Asked — Edited

Why Not Use Google Api?

It was suggested on another forum that we tie in to Google API for a Natural detection. The voice rec that we currently have works well for me. But, I understand that the Google app works without any training or personal dictionary. Just download it, tie it in and BANG! use it without any problems.

Just a thought.

:)


ARC Pro

Upgrade to ARC Pro

Join the ARC Pro community and gain access to a wealth of resources and support, ensuring your robot's success.

#1  

Do you have any more info on this? Sounds interesting. Where can it be downloaded and how did you tie it into ARC? confused

#2  

Hey Dave,

I haven't tied it to EZB. It is just a suggestion for D.J.  It would give us a way of speaking naturally to our robot without all of the training and hassle.  It would use the Google Technologies instead of ours. I will try to find you the link.

Mel

#3  

here is the post from the forum that the person wrote: (This is intended for Linux, but I am Sure that google has a windows version of this. Or, it may be cross-platformed.)

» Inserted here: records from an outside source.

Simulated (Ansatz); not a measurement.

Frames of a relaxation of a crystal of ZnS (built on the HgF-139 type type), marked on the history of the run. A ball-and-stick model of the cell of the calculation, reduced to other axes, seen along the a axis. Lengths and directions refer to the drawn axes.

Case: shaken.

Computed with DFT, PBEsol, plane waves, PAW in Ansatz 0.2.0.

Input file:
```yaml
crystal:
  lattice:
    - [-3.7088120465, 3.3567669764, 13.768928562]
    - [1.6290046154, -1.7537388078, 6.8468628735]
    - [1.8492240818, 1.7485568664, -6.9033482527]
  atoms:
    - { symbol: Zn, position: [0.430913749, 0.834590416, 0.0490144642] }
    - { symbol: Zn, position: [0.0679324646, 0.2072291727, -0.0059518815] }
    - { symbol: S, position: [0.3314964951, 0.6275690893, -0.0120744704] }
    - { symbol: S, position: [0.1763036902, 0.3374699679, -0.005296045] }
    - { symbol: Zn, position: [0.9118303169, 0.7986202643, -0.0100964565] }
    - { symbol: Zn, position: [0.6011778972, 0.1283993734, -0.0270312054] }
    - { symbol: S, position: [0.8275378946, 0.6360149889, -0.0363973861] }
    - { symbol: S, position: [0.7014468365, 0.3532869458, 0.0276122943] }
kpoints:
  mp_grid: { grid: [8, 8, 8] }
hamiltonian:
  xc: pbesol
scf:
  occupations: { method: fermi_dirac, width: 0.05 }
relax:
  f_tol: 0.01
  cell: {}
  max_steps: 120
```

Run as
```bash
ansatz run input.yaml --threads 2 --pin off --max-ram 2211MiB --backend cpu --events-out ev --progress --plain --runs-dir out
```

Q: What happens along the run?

I want to test using the Google speech API for speech recognition, instead of Julius. I think it might give better results and remove the need for training the robot to your voice etc. Of course it requires online internet access for operation, but that should not be much of an issue. I found some information about using the API:

https://gist.github.com/alotaiba/1730160

http://achuwilson.wordpress.com/2012/06 ... ros-linux/

There even already is a ROS package using the API:

http://wiki.ros.org/gspeech

This package still uses API v1, but it should be possible to use v2 already:

https://github.com/gillesdemey/google-speech-v2

So I will just update the gspeech package and integrate it into the QBO stack.

Do you have any thoughts on the topic?

#4  

I found this article showing how to use Google Speech Recognition in a windows application. Apparently, you use standard windows functions and available libraries to record a file in a format that Google can understand "flac in 16 kHz and 16 bit per sample with 1(mono) channel format" and then send it to Google through a web service. They will send a text response of the recognized speech as JSON.

http://www.codeproject.com/Articles/338010/Fun-with-Google-Speech-Recognition-service

Alan

#5  

It would be great to compare Windows VR with Google Speech Recognition for accuracy and implementation!

United Kingdom
#6  

Google's API is slow compared to Microsoft's SAPI. It also relies on the internet connection from what I've (quickly) read.

Sure, MS SAPI isn't great, it takes a lot of training to be accurate however 90% of the time the problems are due to the microphone not the training. I have no issues with MS SAPI when I use a good microphone. I have few issues after years of training with the built in microphone in my webcam that is 2-3 meters from where I am usually sat.

Like everything, there are pros and cons.

Personally I would use Dragon Naturally Speaking over Google if changing the Speech Recognition API was an option. It may be more expensive but I couldn't fault it.

#7  

OK, so SLOW is the reason that we are not using Google.

#8  

"OK, so SLOW is the reason that we are not using Google."

Well, I think the fact that Microsoft SAPI is built into Windows 7 and above, and was a free download for XP is probably why we are using SAPI more than the slow response from Google. It is too bad that Dragon changed from being SAPI compliant to their own API's. Earlier versions would just drop in and replace Microsoft Speech Recognition with no work at all for application developers. That way, those who wanted to spend the extra money for more accurate recognition could do so, and those who were happy with M$ could use it and the developer didn't need to worry about it.

Alan

United Kingdom
#9  

I don't think the speed is the reason we don't use Google API. It's likely because Google's API is pretty new for a start.

While I said it is slow it may not be too slow depending on the application. But for conversations it would be like talking to someone over a satellite feed with a 1-2 second delay. Personally I wouldn't be happy with that.

You could always do a work around and use whatever API you like, which then sends the info to ARC via one of the various methods. A middle man if you will.

#10  

What I meant was, the robot having heard what you say could do a voice search if it does not know what you are talking about and use google voice search to get the answer. Even an EZ-Pedia.